Speed Dating…does this sound exciting or terrifying to you? But this event does have a qualifier. It was Literary Speed Dating, run by the reputable organisation the ASA, Australian Society of Authors.
I had enrolled after I saw that some others that I knew were also going, but as the time got closer, I began to have some doubts and fears!
I got my priorities in order. Had my scruffy nails manicured and my eyebrows (what is left of them) tidied up.
I prepared a short bio, with a small photo of self and a list of the works I wanted to pitch. I wrote and re-wrote endless summaries of my 3 picture books and I practised with a friend and my husband while the oven timer was on. Because all you were getting with each editor or publisher, was 3 minutes!
Believe me, 3 minutes is very short and there is a fine line between gabbling and presenting with clarity. I went over and over the pitches in my head instead of sleeping, until I could speak without notes.
I decided there would be time for only 2 picture book pitches so I chose the two best. I also had a middle grade novel to pitch and I had some postcards printed with an appropriate image and with all my contact details on the back…just so that it was a bit different to a business card.
The event was in Sydney so I left my farm early in the morning, drove down and negotiated the terrifying car park at Broadway, memorising the car park number and colour!
After meeting up with some familiar faces, we registered and finally the doors opened. It was a bit of a rush to locate the publisher’s table and then begin queuing. I had been given advice to pitch the work that I thought was the most worthy ( Wild Honey) although I had thought I would have a bit of a warm up with my Picture Books.
I pitched Wild Honey to Lynsay Knight, Publisher at Walker books and she was most attentive and responsive and asked me to send her the manuscript. I then pitched 2 of my Picture books to Catriona Murdie from Penguin Random House and she too was very responsive. I just had time to rejoin the Walker queue and pitch the same Picture books this time to Lynsay Knight.

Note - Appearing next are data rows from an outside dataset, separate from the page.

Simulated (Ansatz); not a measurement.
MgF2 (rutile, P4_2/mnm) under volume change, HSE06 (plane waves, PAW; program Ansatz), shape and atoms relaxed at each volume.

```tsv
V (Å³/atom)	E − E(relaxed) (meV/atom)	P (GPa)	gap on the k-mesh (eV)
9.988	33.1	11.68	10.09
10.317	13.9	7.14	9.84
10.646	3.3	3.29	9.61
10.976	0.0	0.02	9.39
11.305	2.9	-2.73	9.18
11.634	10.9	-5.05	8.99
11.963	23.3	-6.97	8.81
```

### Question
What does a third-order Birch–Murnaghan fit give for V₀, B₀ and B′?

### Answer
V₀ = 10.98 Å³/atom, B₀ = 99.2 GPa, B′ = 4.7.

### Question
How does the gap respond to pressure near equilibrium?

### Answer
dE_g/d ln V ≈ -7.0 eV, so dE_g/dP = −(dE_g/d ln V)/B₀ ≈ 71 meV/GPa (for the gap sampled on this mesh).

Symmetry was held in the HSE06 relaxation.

It was all over in about two hours and with a sigh of relief, a group of us headed for a nearby pub to debrief and have a sip or two with a bowl of wedges to help with our recovery.
In summary the exercise was very worthwhile because it made you evaluate your work, define the themes and the qualities that your work might have to make it stand out in the marketplace. And we came away with some valuable business cards and contacts.
And I finally found the car, after wandering in Level1 Red, then remembering it was Level1A Red; who designs these mezzanine structures?